Wood shortages limit Stora Enso's Q2 growth

Stora Enso's share price fell by 10% this morning on the publication of Q2 results that failed to live up to expectations.

The share price dropped sharply, despite a 49% year-on-year increase in operational EBIT (earnings before interest & tax) to €327m (£293m), significantly below the €338m expected, and a sales increase of 5.4% to €2.7bn (£2.4bn) for the quarter.

The slowdown in performance at the Finnish paper and pulp company was attributed to a shortage in wood, but growth was maintained by favourable prices and an active management of Stora’s product mix. The company’s share price on the Copenhagen stock exchange had dropped 10% to €14.68 at the time of writing.

“Six consecutive quarters of sales growth prove that we have reached a level of sustainable profitable growth,” said chief executive Karl-Henrik Sundström. “I am proud of the strong increase in operational EBIT of 50% to €327m, despite the temporary headwinds that we have had during the quarter.

“Production-related issues, higher maintenance and tight wood supply had negative impacts. If we look specifically at consumer board, even with headwinds in production effecting volumes substantially, the division reached all-time high in sales. All in all, we still have untapped potential to grab.

“I am very pleased with our new, more ambitious, financial targets regarding net debt to EBITDA and debt to equity ratio. These are signalling our aim to reach an investment grade credit rating.”
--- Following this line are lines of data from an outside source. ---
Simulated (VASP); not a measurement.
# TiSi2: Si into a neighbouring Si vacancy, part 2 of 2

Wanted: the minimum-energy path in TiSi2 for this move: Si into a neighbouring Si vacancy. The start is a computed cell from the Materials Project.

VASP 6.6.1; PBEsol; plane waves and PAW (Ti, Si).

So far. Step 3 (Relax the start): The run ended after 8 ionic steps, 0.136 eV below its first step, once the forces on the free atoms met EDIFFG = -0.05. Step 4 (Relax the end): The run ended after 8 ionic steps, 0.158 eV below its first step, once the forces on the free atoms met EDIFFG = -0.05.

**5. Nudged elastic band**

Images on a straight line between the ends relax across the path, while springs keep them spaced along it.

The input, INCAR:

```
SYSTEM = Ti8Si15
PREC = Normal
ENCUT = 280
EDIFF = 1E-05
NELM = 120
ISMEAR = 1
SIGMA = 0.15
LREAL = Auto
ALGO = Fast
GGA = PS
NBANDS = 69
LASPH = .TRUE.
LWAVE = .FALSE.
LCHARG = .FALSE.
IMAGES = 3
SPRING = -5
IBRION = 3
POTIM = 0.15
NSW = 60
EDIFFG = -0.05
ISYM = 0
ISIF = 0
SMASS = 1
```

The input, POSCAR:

With an EBIT increase of 60.4% across the first half of 2018, Stora’s outlook for Q3 foresees EBIT remaining in line with Q2 and sales continuing to hover around the region of €2.7bn.

In Q2, maintenance costs were €15m higher than initially forecast, and risks of forest fires affecting harvesting conditions will continue to keep the Nordic wood situation “tight”. It is expected to be detrimental to Stora to the tune of €10m across Q3.

However, Sundström did pledge to keep his company “ambitious”, with continued consideration on converting its Oulu paper mill into a centre for packaging board production to further its “transformation journey”.

Investment across the operation included a new cross-laminated timber unit at its Gruvön sawmill and a new fluff pulp line at its Skutskär mill.